A Letter From Cecilia
The first time I flew alone with Mia, she was fourteen months old. I had a stroller, a carry-on, a change bag, a car seat I was somehow supposed to gate-check, and approximately forty-seven snacks. By the time we reached the departure gate, I had lost one shoe. Hers, not mine. And she had eaten half a boarding pass.
Nobody had told me any of the things I know now. Not the tricks that make security feel survivable. Not the ways to keep a two-year-old entertained without a screen for the entire flight. Not the small things that turn a chaotic airport experience into something you can actually enjoy, or at least get through with your dignity mostly intact.
Alessandro and I built MiaMily because we needed it ourselves. Two careers in finance, three children, hundreds of trips, and more airport floors than I care to think about. Every product we have ever made started from a real problem we could not solve any other way.
This letter series is the same idea, but for the things that cannot go in a suitcase. The knowledge. The small adjustments. The things that only come from doing it wrong enough times to finally get it right.
Before You Leave The House
The trip begins the evening before
Pack the carry-on the night before without your children watching. The moment a child sees you putting things in a bag, they want to contribute. At 6 am, this means discovering your carefully packed toiletry bag has been replaced with a plastic dinosaur, three hairbands, and a half-eaten rice cake you didn't know existed.
Pack after they are asleep. Check it against a list. Then leave it by the door where nobody can improve it.
The best packing system I have found is three small pouches inside the carry-on: one for documents, one for snacks, one for entertainment. Everything has a place. Nothing gets hunted for in the security queue.
One bag per person, children included
Not "one bag plus a change bag plus a small backpack that somehow weighs eight kilos." One bag each. The discipline of this constraint forces you to pack only what you actually need and teaches children from an early age that they are responsible for their own things.
From age four, Mia had her own small backpack with her essentials: her favourite toy, her snacks, and her headphones. She was proud of it. She never lost anything. Children rise to responsibility when you give it to them early.

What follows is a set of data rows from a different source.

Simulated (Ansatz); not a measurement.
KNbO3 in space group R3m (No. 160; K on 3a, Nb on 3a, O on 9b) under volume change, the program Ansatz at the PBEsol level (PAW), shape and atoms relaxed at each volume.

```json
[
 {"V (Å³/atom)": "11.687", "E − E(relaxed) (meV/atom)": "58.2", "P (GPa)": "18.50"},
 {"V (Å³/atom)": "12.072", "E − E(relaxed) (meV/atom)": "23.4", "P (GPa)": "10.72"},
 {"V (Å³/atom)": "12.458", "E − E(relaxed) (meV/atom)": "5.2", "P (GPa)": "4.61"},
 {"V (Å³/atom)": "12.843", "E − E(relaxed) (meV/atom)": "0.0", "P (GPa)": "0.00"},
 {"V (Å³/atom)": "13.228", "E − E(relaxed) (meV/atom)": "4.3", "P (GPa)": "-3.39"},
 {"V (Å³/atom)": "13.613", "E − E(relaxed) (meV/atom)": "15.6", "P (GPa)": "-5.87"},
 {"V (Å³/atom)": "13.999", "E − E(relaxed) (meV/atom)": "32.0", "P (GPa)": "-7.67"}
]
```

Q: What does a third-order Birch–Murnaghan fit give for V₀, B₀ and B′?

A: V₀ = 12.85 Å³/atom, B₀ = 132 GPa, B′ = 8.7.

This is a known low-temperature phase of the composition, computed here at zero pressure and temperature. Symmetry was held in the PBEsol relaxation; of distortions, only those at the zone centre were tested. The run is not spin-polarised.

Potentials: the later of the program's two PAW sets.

The document check was done the night before
Passports. Boarding passes. Travel insurance. Any visas or entry requirements for your destination? Check all of these the evening before departure, not at 5 am when the taxi is waiting.
Also check: are all children's passports valid for at least six months beyond your return date? Many countries require this. It is the kind of thing you discover at the check-in desk at 5am if you don't check it the week before.